In District Court Review Number Two, I am going to briefly discuss a recent R&R recommending a grant of habeas relief based on the ground of insufficient evidence to establish depraved indifference.
[EDIT - In the original post I never included the name of the case. It's Wells v. Perez, 10-CV-1107 (SDNY) (DC)(JCF)]
While the R&R was covered at length in the New York Law Journal (as I have said before, I will not provide a link to a subscription only site -- so here's one to the New York Post's brief article on the case), the R&R does not seem to be published anywhere. I had to print it off PACER. But it was worth the $2.40. It's a really fascinating decision.
The case itself is quite infamous. In fact, you can watch a Dateline NBC video about the case here. It concerns a drunk driver who struck and killed a mother of three. Petitioner, a popular party promoter, was, according to Dateline, one of the "worst kind of drunk drivers," namely someone who had been a repeat drunk driver.

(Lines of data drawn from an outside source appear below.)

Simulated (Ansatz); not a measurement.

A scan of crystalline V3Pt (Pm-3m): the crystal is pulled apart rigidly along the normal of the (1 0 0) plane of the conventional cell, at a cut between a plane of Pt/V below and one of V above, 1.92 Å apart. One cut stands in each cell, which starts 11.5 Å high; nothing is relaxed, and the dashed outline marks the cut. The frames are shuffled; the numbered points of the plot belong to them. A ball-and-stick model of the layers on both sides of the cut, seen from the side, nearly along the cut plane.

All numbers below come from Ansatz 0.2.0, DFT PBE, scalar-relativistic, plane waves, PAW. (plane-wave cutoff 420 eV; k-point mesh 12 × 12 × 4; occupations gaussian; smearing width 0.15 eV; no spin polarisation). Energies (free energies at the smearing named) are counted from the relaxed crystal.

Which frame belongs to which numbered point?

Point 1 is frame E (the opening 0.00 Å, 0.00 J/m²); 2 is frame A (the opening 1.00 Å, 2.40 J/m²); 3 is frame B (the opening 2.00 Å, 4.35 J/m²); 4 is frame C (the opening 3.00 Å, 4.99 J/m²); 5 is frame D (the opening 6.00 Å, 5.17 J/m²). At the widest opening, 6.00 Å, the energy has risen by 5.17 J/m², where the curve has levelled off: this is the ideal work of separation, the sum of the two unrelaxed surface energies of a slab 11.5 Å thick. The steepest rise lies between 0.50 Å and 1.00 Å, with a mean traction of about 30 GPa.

I have previously talked at length about the changes to the depraved indifference laws. This was a case where all of the changes to the law applied to the case. Although the conviction occurred before Feingold, the case was still pending on appeal when Feingold (the case that actually altered the depraved indifference law) was decided. This meant that, for the appeals courts to uphold the conviction, it was necessary for the trial evidence to establish that petitioner had a depraved state of mind. Relying on a New York Court of Appeals decision that discussed the relationship between intoxication and a depraved state of mind, the MJ concluded that the facts did not rise to the level of depravity.
The more interesting part of the decision, though, is how the MJ navigates the habeas corpus procedural issues. At trial, counsel argued that the evidence was legally insufficient to established depraved indifference. It was about as preserved as it could have been under the law as it stood at the time. However, counsel did not make the Feingold argument -- that depraved indifference was its own culpable mental state that needed to be evaluated from the defendant's subjective perspective.
For this reason, the New York appellate court concluded that the claim was unpreserved. Seems illogical, right? How can a claim of law be unpreserved when it did not even exist at the time of the trial? The MJ acknowledges the illogic of this, but nevertheless concludes that New York law requires it. Thus, the appellate court's state procedural bar was independent and adequate.
However, the MJ says that there is cause for the procedural default. In fact, he flips around the illogic of New York's preservation rule. He says, "Because New York's law on depraved indifference changed markedly while Mr. Wells' case was on direct appeal, the legal bases for his sufficiency claim was not reasonably available to his attorney at the time of trial." R&R at 30-31. Due to the drastic change in law, he later adds, "It would therefore be unreasonable to hold the petitioner's counsel to a standard of performance that would have required him to make multiple legal sufficiency objections based on hypothetical future changes in the law." Id. at 31.
One problem: this sounds like a futility argument, which the Second Circuit rejected in an unpublished depraved indifference decision called Brown v. Ercole (discussed here). The MJ provides the following explanation as to why that case does not control:
New York courts prior to Feingold had never applied the standard subsequently adopted in that decision. Thus, it was not until after Feingold that defense attorneys generally started making objections based on the prosecution's failute to prove "culpability."
Unfortunately, that doesn't completely persuade me. It's what the MJ said plus this -- this case is distinguishable from Brown. In that case, the defense attorney did not raise any challenge to the sufficiency of the evidence. None at all. Here counsel made the one that was available to him at the time. It was only unpreserved because he did not make the hypothetical argument based on a change in law. To me, that's a big difference and completely distinguishes it from the previous futility case.
The MJ here noted that other DJ's had followed similar paths in depraved indifference cases, citing to Petronio (discussed around here before) and Fernandez v. Smith (discussed in the Petronio post).
Before we get too excited about this, it still needs to go through the DJ. But even if the DJ disagrees with the R&R, let's hope that the DJ grants a COA.